The court specifically referenced the fact that she was informed of the charges against her in writing in two separate orders, Aug. 20, 2015, and Oct. 2, 2015; she already had an attorney; and that she had more than six weeks to prepare a defense.
The Court of Appeals also noted that plaintiff did not argue that the trial court had not afforded her the presumption of innocence nor did she allege that her self-incriminating testimony at the Oct. 2, 2015, hearing on her motion for reconsideration was coerced.

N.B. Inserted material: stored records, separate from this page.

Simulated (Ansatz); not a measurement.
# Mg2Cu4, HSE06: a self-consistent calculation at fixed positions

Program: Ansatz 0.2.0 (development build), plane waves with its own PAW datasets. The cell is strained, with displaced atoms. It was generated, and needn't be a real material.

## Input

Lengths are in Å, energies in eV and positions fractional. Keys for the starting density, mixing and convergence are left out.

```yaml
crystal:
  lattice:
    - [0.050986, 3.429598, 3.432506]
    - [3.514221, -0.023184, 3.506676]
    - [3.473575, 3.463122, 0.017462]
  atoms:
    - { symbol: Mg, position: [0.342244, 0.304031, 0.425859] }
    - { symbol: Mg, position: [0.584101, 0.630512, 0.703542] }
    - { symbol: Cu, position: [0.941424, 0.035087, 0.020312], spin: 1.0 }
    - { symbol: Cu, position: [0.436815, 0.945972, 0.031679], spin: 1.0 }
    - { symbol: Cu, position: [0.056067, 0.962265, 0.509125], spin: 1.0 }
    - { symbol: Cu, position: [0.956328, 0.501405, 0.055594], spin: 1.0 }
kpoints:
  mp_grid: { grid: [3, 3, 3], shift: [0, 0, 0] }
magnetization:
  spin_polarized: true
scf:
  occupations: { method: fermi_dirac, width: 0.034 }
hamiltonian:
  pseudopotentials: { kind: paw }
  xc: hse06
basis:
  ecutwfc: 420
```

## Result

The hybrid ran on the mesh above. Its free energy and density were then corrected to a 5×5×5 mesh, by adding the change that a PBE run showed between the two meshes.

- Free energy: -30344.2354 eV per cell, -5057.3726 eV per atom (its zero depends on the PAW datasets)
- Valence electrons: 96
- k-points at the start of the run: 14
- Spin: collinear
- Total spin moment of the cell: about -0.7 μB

The court reasoned that the trial court record showed that plaintiff was informed of the nature of the charge against her, given an opportunity to work with her attorney to prepare a defense, and afforded the presumption of innocence and the privilege against self-incrimination.
The court also concluded that the testimony and evidence presented at the Oct. 2, 2015, hearing supported the trial court’s finding beyond a reasonable doubt that plaintiff had removed items from the storage facility unilaterally, in violation of the parties’ judgment of divorce.
Ultimately, the Court of Appeals held that, in light of the record support for the trial court’s findings of fact, the trial court did not abuse its discretion in issuing an order of criminal contempt against plaintiff.
Plaintiff’s counsel filed a motion for reconsideration on March 23, 2017, and the case is still pending.
Neither plaintiff’s counsel Dennis L. Perkins, nor defendant’s counsel Neil C. Szabo responded to requests for comment.